I’m a curly-haired girl and my hair is completely unpredictable - I’m the kind of person who gets nervous whenever I walk into a hair salon. But imagine being a toddler that’s terrified of scissors, or never had a haircut before. And then imagine that toddler’s mother – watching their nervous little one about to have their first haircut AND probably having unrealistic expectations of what their hair is going to look like afterwards. Now imagine that you are the owner of that salon, trying to make sure everyone leaves happy – sound stressful? Not to Eda!
Eda is a mother of three and the owner of Edamama - a local Brooklyn hair salon and activity center for little ones. The first thing I notice is that Eda is extremely laid back and friendly – it should come as no surprise that she tells me the key to success is creating a welcoming atmosphere. When I walked into Edamama, I immediately noticed the underwater story, which Eda’s first two children dreamed up, along with its “characters”– an octopus, a mermaid, a yellow submarine, and “Sharky” the shark. Edamama offers an expansive children’s library and weekly activities and classes – from “Puppetsburg” (a puppet show in Williamsburg) to singalongs, and “Little Yoga Hour.” Mothers can bring their children for the sing-a-long and then can later bring them back to the “place with the octopus” – a place that they now love and trust – to get a haircut. It’s what Eda calls “a happy place”, and she’s planned these details intentionally in order to create the best possible experience for everyone.

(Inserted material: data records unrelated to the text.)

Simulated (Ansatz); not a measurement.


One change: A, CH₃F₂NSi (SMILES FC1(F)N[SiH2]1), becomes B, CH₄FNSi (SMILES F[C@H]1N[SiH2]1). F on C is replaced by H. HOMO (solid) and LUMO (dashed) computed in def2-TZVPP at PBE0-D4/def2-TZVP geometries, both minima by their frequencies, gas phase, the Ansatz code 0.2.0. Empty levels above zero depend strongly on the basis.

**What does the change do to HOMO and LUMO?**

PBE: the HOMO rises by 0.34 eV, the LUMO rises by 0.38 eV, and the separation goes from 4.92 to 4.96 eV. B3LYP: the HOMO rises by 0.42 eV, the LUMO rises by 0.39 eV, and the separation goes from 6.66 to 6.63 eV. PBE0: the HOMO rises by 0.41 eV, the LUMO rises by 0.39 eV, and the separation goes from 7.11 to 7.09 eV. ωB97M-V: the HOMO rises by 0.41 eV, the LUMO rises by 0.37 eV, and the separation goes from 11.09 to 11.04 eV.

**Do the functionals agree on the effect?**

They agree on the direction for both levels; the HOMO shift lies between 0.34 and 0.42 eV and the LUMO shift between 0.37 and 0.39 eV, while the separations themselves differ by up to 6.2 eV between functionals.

Eda wasn’t always in the children’s hair salon business. Prior to Edamama, Eda spent many years managing global brands in advertising – wooing clients, pitching businesses and endlessly working on campaigns. With a third child on the way, she realized that she wouldn’t be able to give her work the attention it deserved, and she’s not one to “half ass” anything. She opened her own business, one that brought her closer to her world of motherhood, and she’s now “100% all in.”
Here is my Q&A with Eda:
Q: You had a successful career in project and brand management in advertising. How did you transfer skills from the corporate world to running a small business?
A: I came from a world of brand building, so I harnessed everything I had learned to properly build my own brand. I spent a long time thinking about the strategy and working through every detail, and knew what things would be important to me. Even the little details, like the characters in here, were thought through. My kids helped me come up with the characters, but I wrote full character briefs before I had them painted on the walls and turned into hanging papier-mâché art. I also came from an industry that’s very service-based – but instead of servicing clients, I am now making sure that all the mothers that come in here are very happy. Parents worry, and as a mother I totally understand that. My job is to make sure they don’t have to worry. More than half of my time is spent making sure that customer service is the best it can be.
Q: How do your children feel about the business?
A: My children have always been a part of the business, right from the start. The underwater theme was their idea, and they helped me with the characters. They have been involved in building the business, and it’s been a great bonding experience. The children love coming to the salon, and they are also proud of me and all I’ve accomplished, which is an incredible feeling. At school one day, my daughter was finishing a paper where they had to fill in the blanks. One of them was “My mom is _________” and she put “My mom is amazing” – it filled me with such joy! I want them to feel proud of the salon and to be happy with it. It’s something that’s become very fulfilling.
Q: You have three children and a small business – how do you do it!?
A: I was pregnant with my third child, my youngest daughter, when I signed the lease on the space...and it was a lot of work, juggling two children, a pregnancy, and a new business! I had a C-section with her, and I had to be back in the salon a week later. Sometimes when you are working at that kind of pace, you have to forgive yourself if you drop the ball on something. The saying “it takes a village” is true and my employees have become part of my village and I am so grateful for them. It’s like running a show every day and you need to be prepared for the weirdest things to happen – because they WILL happen! You just have to keep reminding yourself that you need to turn up and do your best every single day. That’s all you can ask of yourself. It’s hard sometimes, but it pays off.
Finally, if you had 3 tips for other mothers and small business owners that you wish someone would have told you, what would they be?
1) Owning your own business is a 24/7 commitment. I was aware of this before we opened the store, but what I did not realize is the significant shift it created in our family life. I don't get to see my family as much as I used to on the weekends as those days are the busiest days for the business. And I am at the store. Instead I take two days off during the week to compensate the weekend family time. I would advise others to think through the impact of owning their business on the family life and be aware of potential shifts before committing to it.
2) Make sure your partner is on-board with your commitment and what it means for him/her. I'm so lucky to have my amazing husband who always had been encouraging and helpful. I would not be able to do what I am doing without him. Because of him I have the piece of mind about my family and can focus on the business.
3) Make time for yourself to rest, sleep and workout. I think the first thing to fall by the wayside is me-time. In order to not to burn yourself out you need to carve time for yourself.